I’m watching Deadliest Catch, and I have to wonder: how do only King Crab get into the pots? I mean…I’m sure there’s the odd shrimp or lobster or other crab species in there, but in watching the show it looks to be 99% king crab.
And for fishing boats for actual fish, ones that swim, I assume they use large nets? How do they only get mackerel, or tuna, or salmon? Are their fish finders, instincts, and knowledge of what fish congregate where that good?
It’s too cold for lobster up there. I would assume that the shrimp have a preferred area that isn’t where the king crabs are. I’ve also heard that male king crabs and female king crabs tend to congregate separately, but I can’t vouch for that.

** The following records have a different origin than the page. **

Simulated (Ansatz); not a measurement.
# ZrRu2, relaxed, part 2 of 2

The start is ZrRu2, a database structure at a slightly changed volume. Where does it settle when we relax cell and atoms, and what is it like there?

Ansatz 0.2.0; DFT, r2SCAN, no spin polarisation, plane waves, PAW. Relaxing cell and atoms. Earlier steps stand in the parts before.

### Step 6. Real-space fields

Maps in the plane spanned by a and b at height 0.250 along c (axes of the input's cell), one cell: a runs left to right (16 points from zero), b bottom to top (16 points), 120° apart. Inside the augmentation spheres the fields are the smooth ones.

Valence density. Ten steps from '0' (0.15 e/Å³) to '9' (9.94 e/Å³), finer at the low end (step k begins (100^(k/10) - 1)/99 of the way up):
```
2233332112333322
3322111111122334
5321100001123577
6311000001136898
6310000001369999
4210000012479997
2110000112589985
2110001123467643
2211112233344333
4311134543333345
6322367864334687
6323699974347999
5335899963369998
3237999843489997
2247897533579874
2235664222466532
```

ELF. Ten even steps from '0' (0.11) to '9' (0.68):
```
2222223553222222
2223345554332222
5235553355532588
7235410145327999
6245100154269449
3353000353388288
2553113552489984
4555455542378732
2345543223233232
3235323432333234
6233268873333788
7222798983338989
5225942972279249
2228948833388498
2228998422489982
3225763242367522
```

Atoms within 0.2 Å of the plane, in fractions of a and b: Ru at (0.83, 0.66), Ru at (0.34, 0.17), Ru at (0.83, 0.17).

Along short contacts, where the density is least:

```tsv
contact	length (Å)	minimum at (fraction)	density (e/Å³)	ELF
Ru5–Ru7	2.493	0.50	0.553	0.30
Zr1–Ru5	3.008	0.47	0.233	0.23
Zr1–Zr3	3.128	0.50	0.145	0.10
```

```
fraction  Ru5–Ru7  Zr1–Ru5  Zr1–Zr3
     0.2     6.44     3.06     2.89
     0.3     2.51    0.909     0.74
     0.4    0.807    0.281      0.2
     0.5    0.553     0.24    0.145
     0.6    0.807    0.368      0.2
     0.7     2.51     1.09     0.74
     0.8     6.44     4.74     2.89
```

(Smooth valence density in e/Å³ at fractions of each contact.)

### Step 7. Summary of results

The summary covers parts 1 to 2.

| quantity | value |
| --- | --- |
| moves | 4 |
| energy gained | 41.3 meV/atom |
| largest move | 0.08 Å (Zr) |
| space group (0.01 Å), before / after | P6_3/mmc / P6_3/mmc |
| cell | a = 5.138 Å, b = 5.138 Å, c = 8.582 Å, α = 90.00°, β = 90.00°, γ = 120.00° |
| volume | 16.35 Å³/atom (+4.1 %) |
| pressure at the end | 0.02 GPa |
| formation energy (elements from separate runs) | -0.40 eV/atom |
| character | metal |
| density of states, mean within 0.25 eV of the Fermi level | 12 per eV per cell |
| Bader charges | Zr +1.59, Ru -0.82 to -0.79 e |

Well, they don’t just catch the fish they want. If they set their nets on a school of tuna or mackeral, that’s mostly what they will get. However, often there will be a good deal of what is called “bycatch,” non-commercial fish that are simply discarded, often in a dead or dying condition. Commercial fishing can sometimes be very wasteful.
Generally it’s discarded because 1) it’s not economically worthwhile in terms of time to sort through for the few saleable species, and 2) the low-value stuff would take up cargo space that could be used for the valuable species. You’re not going to fill up your hold with species suitable for cat food when you need it for tuna.
It is not that the incidental bycatch is not marketable, (there is a market for most all fish) but that the bycatch are species that are protected and not allowed to be kept. And they must be thrown overboard to prevent the boat from profiting by ‘accidental’ catches. Even though these fish are dead and valuable they must be discarded.
This incidental bycatch can determine when the fishing season must end. numbers below are used for example only
Say it is bottomfish season here in the Pacific NW and a million pounds is the seasonal quota for the sole, flounder, etc that can be caught. But yellow-eyed rockfish are endangered and an incidental bycatch of 10000 lbs is the limit. Once that 10000 lbs is caught (and discarded) the season is OVER for the entire fleet, even if 600,000 lbs of the allowable sole, etc is still uncaught. The gives the fleet incentive to fish in areas where they are less likely to catch the yellow-eye. The industry is highly regulated including onboard cameras and GPS.
As far as crab and the Deadliest Catch goes, crab pots are designed to allow for escape for non-target species, and under-size and females can be safely tossed back without harm to the crab.
Yes the byproducts are desireable. I spent 29 years working as a manager at a plant that used the scrap and otherwise undesireable human food grade fish to make fishmeal, fishoil, pet food flavors and hatchery fish feed among other things.
The hatchery feed was mainly for salmon and required a high level of fish protien since that is what salmon eat, other fish. What protien we could not make ourselves had to be imported from South American as fishmeal.
Fish meal is a huge worldwide commodity. White fish from Alaska, anchovy from Peru and Chile, menhaden from the gulf of Mexico. But these are caught fairly close to shore in one or 2 day trips. If you are fishing tuna the boats go very long distances and you would not want to use the space to keep so called ‘trash’ fish.
The captains tend to have spots where they caught large loads of crabs in the past. However, this doesn’t alway work as there can be few crabs or the wrong type. I remember one episode where a ship caught a huge load of crab. Unfortunately, the crab were all female and had to be thrown back.
Why do they call them “pots” when they are clearly not made from pottery materials, such as porcelain or ceramic (some of them could be made of cast iron, I suppose, but the pictures I’ve seen don’t really look like it)? In fact, they look a lot like cages.